ACT-Planck data and phase transitions from a viable no-scale Standard Model completion

TL;DR

This paper presents a realistic classically scale-invariant model that explains large hierarchies, predicts first-order phase transitions, and describes a two-stage inflationary cosmology compatible with recent observational data.

Contribution

It constructs a fully realistic, observationally consistent model based on classical scale invariance that features a novel two-stage inflationary scenario.

Findings

Model accounts for all observational evidence of new physics.

Compatible with recent inflationary constraints from Planck, BICEP/Keck, and ACT.

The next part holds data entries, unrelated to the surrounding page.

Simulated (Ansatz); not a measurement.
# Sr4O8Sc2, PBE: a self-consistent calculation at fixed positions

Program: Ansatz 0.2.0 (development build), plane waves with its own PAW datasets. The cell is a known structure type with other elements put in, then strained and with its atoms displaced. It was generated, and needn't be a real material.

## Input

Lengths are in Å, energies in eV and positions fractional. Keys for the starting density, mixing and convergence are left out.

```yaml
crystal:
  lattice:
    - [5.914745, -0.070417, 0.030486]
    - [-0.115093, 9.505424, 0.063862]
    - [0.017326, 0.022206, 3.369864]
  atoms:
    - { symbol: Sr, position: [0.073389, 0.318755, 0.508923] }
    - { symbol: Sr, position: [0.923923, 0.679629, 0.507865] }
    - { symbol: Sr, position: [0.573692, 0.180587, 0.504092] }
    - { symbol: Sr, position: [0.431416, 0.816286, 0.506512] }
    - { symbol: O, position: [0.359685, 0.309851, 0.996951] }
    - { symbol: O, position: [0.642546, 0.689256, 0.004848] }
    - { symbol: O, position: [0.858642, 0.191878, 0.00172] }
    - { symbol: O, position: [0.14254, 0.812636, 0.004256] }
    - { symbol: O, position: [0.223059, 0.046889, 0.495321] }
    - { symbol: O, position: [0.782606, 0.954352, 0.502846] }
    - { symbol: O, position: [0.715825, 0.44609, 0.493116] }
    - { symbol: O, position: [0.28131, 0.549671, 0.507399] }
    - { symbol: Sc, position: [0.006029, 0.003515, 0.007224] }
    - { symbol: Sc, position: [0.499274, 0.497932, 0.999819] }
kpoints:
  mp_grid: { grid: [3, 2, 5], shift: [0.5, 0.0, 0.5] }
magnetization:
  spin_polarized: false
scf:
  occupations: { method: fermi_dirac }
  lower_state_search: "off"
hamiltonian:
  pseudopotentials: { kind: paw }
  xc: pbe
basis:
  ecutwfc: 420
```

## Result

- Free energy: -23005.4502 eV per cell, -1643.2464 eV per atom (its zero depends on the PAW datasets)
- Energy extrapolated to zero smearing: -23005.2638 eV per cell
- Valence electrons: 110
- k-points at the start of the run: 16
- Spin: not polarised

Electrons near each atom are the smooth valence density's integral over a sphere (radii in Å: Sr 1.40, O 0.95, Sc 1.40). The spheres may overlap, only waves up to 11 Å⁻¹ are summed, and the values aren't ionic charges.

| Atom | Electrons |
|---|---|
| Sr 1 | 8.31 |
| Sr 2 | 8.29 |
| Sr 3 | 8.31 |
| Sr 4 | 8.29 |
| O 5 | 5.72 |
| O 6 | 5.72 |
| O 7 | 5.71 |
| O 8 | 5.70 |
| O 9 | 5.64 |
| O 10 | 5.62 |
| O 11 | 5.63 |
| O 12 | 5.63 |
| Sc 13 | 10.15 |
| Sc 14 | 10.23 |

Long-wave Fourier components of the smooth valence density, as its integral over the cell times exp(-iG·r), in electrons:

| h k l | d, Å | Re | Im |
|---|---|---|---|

Illustrates a non-standard cosmology with two inflation stages separated by radiation dominance.

Abstract

Classically scale-invariant (and perturbative) theories provide a way to understand large hierarchies, as scales are generated through dimensional transmutation. They always lead to first-order phase transitions, since symmetries are radiatively broken, and they generically feature quasi-flat potentials, which are suitable for inflation. We construct a simple but fully realistic model of this kind that accounts for all observational evidence of new physics and is remarkably compatible with the most recent constraints on inflationary observables from both the Planck/BICEP/Keck and the Atacama Cosmology Telescope (ACT) collaborations. This model illustrates how classical scale invariance generically leads to a non-standard cosmology in which inflation occurs in two stages: a slow-roll stage and a thermal stage, separated by a radiation-dominated era.